Today, a little three minute video of Aiailk bay popped up in my facebook feed from my old kayak boss who has his own outfitting company in Seward, now. Some clients of his put it together, and it captures a perfect bluebird day heading out of Resurrection Bay, passing breaching whales, sea lions, and sea birds, kayaking past towering cliffs, tidewater glaciers, and rookeries. Watching the clips, I was reminded of all the perfect days I had the summer I guided, the icy cold breeze on my cheeks in the mornings, taking a boat across the bay with a load of kayaks and tourists. The slow burn of paddling for eight or ten hours along the shores and into coves looking for wildlife and pointing out hanging glaciers in the mountains above. The acrid smell of wet neoprene, used for too many days, wafting up from a pile of gear on the shore. The cold trickle of arctic water on my hands, escaping over the little o-ring around the paddle shaft. The weird heat of the inside of the kayak as I stuck my head in upside down to adjust foot pegs for client after client for weeks and months on end. Watching a family of mergansers grow from tiny chicks to gangling adolescent birds over the course of the summer.
It is easy to remember the idyllic pieces of that season, especially looking forward to my own return to Seward in a week or two. But the hard parts of that summer, and of that job, seem buried a little deeper than the good ones now that that more than ten years of road separate us. The owner of the company I worked for was downright crazy, hiking into the woods where I was camping in the middle of the night to rattle my tent and accuse me of stealing her new puppy, firing employees on a whim in front of a boat full of clients and threatening everyone else’s jobs daily. Tourists could be cranky and stingy, festering family conflict bursting out in the open once they were stuck in a kayak together. Everything I owned molded in my tent, and when I moved into a tiny shack on the other side of town to put some distance between myself and the high proportion of crazy at work, it was literally falling apart around me and rats went through my food in the cabinets at night while my dog and I cowered on my cot and I threw shoes towards the noises in the dark. I was a lonely soul that summer, not cool or confidant enough to hang with the other guides. Enough of an introvert that I didn’t mind the social isolation for the most part, I still struggled to fit in with a crowd that was wilder and more party-prone than I am and mostly ended up on my own on my days off, wandering the town and local trails, avoiding my place of employment and residence, both.
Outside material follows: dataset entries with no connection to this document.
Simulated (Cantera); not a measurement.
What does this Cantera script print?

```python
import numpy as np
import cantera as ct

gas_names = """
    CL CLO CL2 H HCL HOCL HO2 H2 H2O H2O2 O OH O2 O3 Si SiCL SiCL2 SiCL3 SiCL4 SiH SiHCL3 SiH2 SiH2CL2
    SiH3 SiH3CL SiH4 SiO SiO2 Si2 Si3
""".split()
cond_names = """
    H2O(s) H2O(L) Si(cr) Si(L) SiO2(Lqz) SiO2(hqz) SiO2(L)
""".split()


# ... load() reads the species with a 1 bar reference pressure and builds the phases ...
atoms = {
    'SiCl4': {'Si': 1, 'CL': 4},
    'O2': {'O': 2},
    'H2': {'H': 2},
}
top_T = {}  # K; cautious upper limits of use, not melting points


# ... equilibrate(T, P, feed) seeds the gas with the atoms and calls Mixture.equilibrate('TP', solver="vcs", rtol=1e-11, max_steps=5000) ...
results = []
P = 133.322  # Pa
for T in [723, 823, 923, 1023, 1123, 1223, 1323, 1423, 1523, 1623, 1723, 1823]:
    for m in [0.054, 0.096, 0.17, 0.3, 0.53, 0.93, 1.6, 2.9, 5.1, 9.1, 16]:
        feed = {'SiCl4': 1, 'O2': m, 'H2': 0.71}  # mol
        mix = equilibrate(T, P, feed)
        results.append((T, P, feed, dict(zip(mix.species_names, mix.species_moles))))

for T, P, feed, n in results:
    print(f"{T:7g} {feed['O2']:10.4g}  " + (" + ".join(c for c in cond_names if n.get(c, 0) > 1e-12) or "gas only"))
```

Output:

Thinking about pain yesterday brought to mind the variable flagrancies of memory. Sometimes I can’t even remember the specifics of conversations I had yesterday, much less the details of ten or fifteen years past. And yet some of those things are burned into my memory, little images and moments that come unbidden some days and flood my mind when I let them. And that summer was certainly one for creating indelible impressions. But it is the darker side of these remembrances that make me anxious about going back, make me question the bright sunny days in my memory, the competence I thought I had much younger in the world. I am more aware of my own vulnerabilities now, and more unsure of my place in the lives and circles of others that I have not encountered in years. I wonder, tonight, how this place so long imagined after leaving her, will stand up to my memories once I’m on the ground.